Manipulating the Odds

by Steve Lazarowitz

I must confess, I've had a few bad years in a row and it's beginning to get to me. It seems no matter which direction my life heads, it's always uphill and against the wind.

Take, for example, last New Year's Day. The first day of the year. Coincidentally, my birthday. I woke up at roughly 7:00 AM to the smell of smoke and the sound of firemen in the hallway of the apartment building in which I live. Bleary eyed, I realized I couldn't breathe well and it was time to evacuate.

I woke Kara and we proceeded to dress rather quickly and head to the nearby diner, one of the few things open at that hour on New Year's Day. We ate and then had some time to kill before the apartment aired enough to breathe, so I did the only thing I could think of doing. I went to the computer store I manage and opened it up. Even made a couple of sales. Not much is more fun than going to work on your birthday and first day off in a month after the Christmas season, but there you have it. This is how my year began.

I wish I could say it has gone uphill from there, but I can not. Terrorist attacks notwithstanding, this has been a fairly bad year for me, which got me to thinking.

I'm not a Christian and yet, I follow the Christian calendar. The entire way I think about time is based on the life of a man that may or may not have been born 2000 years ago. This is, as far as I can tell, just about the most arbitrary way of keeping time one could pick. It also shows just how religion affects every aspect of our lives, whether we want it to or not.

Why not mark time by other important events? How did they mark time before Jesus was born? They couldn't use BC. It didn't exist yet. Many societies had lunar calendars, such as the ancient Mayans. It was a perfectly working calendar. Why change it? Of course, the Mayans vanished before they got the chance to change it, but that's not my point.

What event could have so changed the world before the birth of Christ? Perhaps the invention of fire or the wheel. A year since the wheel was invented, or year One IYW (in the year of the wheel). Something to think about. New Year's Day is arbitrary. Almost as arbitrary as Tuesday. And what calendar you follow, might well depend on where you're born and which faith you might have been born to.

So, for this coming year, I had a couple of ideas that I would like to try that might give me a better shot at having a good year.
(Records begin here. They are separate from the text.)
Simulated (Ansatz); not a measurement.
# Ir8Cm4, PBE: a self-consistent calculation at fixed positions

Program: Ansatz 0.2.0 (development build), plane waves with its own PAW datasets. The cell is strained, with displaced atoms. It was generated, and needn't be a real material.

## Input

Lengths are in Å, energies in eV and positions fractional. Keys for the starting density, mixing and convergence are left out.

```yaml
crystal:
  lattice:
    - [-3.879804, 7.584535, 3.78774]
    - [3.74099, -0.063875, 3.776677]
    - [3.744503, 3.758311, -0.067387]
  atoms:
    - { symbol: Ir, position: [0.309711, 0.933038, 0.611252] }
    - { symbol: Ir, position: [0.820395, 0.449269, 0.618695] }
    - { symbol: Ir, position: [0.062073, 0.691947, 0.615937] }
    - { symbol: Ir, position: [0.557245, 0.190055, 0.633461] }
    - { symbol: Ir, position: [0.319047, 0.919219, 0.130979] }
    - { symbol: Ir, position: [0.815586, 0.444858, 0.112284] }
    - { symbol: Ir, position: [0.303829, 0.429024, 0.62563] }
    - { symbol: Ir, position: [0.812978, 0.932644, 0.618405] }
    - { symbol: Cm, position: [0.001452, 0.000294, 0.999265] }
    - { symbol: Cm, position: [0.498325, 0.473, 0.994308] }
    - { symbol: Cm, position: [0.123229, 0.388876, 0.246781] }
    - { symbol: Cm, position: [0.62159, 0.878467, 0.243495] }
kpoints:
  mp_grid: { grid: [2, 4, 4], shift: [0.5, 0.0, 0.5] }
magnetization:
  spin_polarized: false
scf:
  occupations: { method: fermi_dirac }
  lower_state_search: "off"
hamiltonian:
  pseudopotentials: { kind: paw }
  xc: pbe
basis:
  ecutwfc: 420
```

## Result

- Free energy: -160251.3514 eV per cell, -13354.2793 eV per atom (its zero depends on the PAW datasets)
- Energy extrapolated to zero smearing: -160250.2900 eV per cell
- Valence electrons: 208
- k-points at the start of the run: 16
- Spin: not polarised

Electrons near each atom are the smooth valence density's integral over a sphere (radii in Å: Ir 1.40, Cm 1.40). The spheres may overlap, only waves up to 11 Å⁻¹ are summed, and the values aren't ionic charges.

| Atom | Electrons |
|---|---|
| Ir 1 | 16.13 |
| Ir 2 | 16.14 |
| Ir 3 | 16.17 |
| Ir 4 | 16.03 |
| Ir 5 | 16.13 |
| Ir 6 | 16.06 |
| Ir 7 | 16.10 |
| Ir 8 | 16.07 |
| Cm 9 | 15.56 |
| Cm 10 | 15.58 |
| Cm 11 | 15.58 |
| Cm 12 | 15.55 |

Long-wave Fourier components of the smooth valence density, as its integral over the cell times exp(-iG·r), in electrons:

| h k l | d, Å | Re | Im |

Around the beginning of September, I'm going to become a religious Jew. The Jewish New Year, or Rosh Hashanah, usually falls in mid-September to early October. My year can begin early. If I don't like the year, somewhere around mid-October, I'll become a pagan. Samhain, or the Pagan New Year, falls on October 31st. I now have several weeks to see if I like my New Year, or it's back to the Drawing Board.

As an interesting side note, Pagans living in the southern hemisphere celebrate Samhain on May first, as paganism relies on seasons to mark the passage of time. If I really run into a bind, I could always head down to Australia next spring and begin my year again.

If the northern hemisphere version of Samhain doesn't work out for me, I can always hold out until the Christian New Year, convert again, and give January 1st a try. It can't be much worse than last year and perhaps it will be better. I am, after all, due for a better year... but if I don't get one, I'm not going to panic.

The Chinese New Year won't be all that far away.